Patti Smith Returns To Singing Live With Brooklyn Concert
Patti Smith Returns To Singing Live With Brooklyn Concert
Patti Smith performed a miniconcert at the Brooklyn Museum on Tuesday to honor photographer Robert Mapplethorpe and add her voice to a series of popup events that represent New York City's first baby steps toward the return of live indoor performances.

NEW YORK: Patti Smith performed a mini-concert at the Brooklyn Museum on Tuesday to honor photographer Robert Mapplethorpe and add her voice to a series of pop-up events that represent New York City’s first baby steps toward the return of live indoor performances.

Smith performed six songs as well as read poetry and excerpts from her book Just Kids in the Beaux-Arts Court at the museum, her voice bouncing off the skylight 60 feet above. It was a concert to also honor museum workers and drew just under 50 people, all socially distanced in widely spaced chairs.

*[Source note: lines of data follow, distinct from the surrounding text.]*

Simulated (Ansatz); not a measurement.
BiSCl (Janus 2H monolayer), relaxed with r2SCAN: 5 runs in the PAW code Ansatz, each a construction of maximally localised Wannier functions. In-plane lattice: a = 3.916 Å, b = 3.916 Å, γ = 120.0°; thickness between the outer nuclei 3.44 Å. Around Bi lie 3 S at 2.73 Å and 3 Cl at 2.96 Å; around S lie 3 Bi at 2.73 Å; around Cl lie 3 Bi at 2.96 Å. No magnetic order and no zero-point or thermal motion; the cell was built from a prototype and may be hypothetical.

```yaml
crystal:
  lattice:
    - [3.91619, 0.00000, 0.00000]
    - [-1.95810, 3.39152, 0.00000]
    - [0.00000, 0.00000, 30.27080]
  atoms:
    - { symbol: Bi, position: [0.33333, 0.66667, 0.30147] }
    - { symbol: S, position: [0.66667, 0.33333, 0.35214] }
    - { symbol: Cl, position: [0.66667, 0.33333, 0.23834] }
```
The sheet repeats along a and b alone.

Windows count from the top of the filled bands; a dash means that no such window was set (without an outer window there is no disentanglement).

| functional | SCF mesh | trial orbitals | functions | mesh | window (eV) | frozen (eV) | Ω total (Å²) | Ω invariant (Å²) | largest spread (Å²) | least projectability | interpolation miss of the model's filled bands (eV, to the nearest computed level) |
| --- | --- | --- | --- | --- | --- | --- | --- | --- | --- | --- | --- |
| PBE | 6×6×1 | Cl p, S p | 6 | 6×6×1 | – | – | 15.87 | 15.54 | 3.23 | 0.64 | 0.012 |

I’m not nervous, but it’s been so long, she told the crowd. An hour later, just before donning her mask and walking off after a standing ovation, she added: Hope to see you soon.

Dressed in black from her boots to her shirt with her gray hair flowing, Smith and an accompanist, Tony Shanahan, performed Wing, My Blakean Year, Grateful and Dancing Barefoot, as well as Tim Hardin’s “How Can We Hang On to a Dream?” and Neil Young’s Helpless. She ended the hourlong set with her biggest hit, Because the Night,” written with Bruce Springsteen.

The concert came on the same day in 1989 that Mapplethorpe died at age 42. It also marked the one-year anniversary of when Smith last performed live, at The Fillmore in San Francisco. She weaved stories about Mapplethorpe and her husband, Fred Smith, with her daughter, Jesse, in attendance. She spoke of the day in 1976 in Detroit that she first locked eyes with her future husband.

Smith, known as the Godmother of Punk, came out of New York in the early 1970s to create a blend of cerebral, raggedly emotional music. On Monday, she read from a selection from Just Kids about her life with Mapplethorpe in the borough of Brooklyn, describing a couple with not much money but a killer record collection.

It was one of many cultural events as part of NY PopsUp, a new festival running until Labor Day that is overseen by producers Scott Rudin and Jane Rosenthal. The shows are being held in performance spaces including The Apollo in Harlem, St. Ann’s Warehouse in Brooklyn and Broadway’s Music Box theater that are able to be adapted for social distancing guidelines.

Other artists expected to participate include Hugh Jackman, Chris Rock, Alec Baldwin, Amy Schumer, Many Patinkin, Q-Tip, Sutton Foster, Billy Porter, Idina Menzel, Rene Fleming, Sarah Jessica Parker and Matthew Broderick.